The Exorcist: A Look into the Devil’s Keep

A while ago I read one of the most horrifying and controversial works of the literatary world. No, it isn’t Atlas Shrugged, by Ayn Rand (but you were close if you guessed it!), but The Exorcist, by William Peter Blatty.

The novel, though written in short, sharp sentences that string together to create some of the weirdest structured paragraphs I’ve ever seen in my life, is hands down one of the most immersing reads I’ve had in a while (first up being The Omen, by David Seltzer, and last being Twilight, by Stephanie Meyer — and yes, I am serious. Shut up).

However, there’s one aspect about the book that was rather baffling to me. The Exorcist is toted as a horror genre novel. Yeah, that makes sense, but … well, I found myself laughing more times than I was probably supposed to during my readthrough; the dialogue is just so cleverly penned. That, and never once during the novel was I frightened or remotely disturbed (and if you want disturbing, get the book from your public library and read page 215. I warned you).

So, upon constantly hearing that the film adaptation of The Exorcist is a heavy-handed blow to the horror genre, with claims by many that the film is “the scariest movie of all time”, I had to check it out.

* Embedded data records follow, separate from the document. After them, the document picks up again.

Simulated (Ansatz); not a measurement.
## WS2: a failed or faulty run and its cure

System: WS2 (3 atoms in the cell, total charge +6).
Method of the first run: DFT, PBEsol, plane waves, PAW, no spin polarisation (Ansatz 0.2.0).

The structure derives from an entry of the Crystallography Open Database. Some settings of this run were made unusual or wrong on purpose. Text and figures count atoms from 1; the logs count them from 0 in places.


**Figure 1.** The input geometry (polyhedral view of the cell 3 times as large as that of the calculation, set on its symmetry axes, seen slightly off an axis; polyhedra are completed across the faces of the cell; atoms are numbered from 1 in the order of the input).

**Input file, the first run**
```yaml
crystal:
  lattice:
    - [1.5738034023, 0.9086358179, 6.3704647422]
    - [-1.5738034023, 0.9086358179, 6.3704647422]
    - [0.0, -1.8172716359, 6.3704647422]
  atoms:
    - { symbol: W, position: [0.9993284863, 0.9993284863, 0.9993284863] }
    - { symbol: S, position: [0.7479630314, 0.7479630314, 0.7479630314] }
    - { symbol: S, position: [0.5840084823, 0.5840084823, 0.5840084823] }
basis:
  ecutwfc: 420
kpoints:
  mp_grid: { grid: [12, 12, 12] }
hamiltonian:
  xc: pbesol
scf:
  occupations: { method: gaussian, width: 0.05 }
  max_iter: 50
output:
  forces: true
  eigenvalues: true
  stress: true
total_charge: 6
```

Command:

A good three or four years ago I tried to watch The Exorcist when it was on TV one Halloween night. I flicked the TV on just as Chris McNeil was passing through the kitchen, and the face of Pazuzu, the demon, showed up against the stove’s range hood. I jumped. Pretty high. And went to flick the light on just as the Pazuzu’s statue face appeared on screen for a quick flash, sending me flying for the TV remote.

“Hi, a/s/l?”

I don’t do well with things that pop up without warning. I think “jump” scares in horror movies are cheap low blows to make up for dodgy writing and directing, and I think the internet “Screamers” you see on Ebaum’s World (wow I’m old) are about the same.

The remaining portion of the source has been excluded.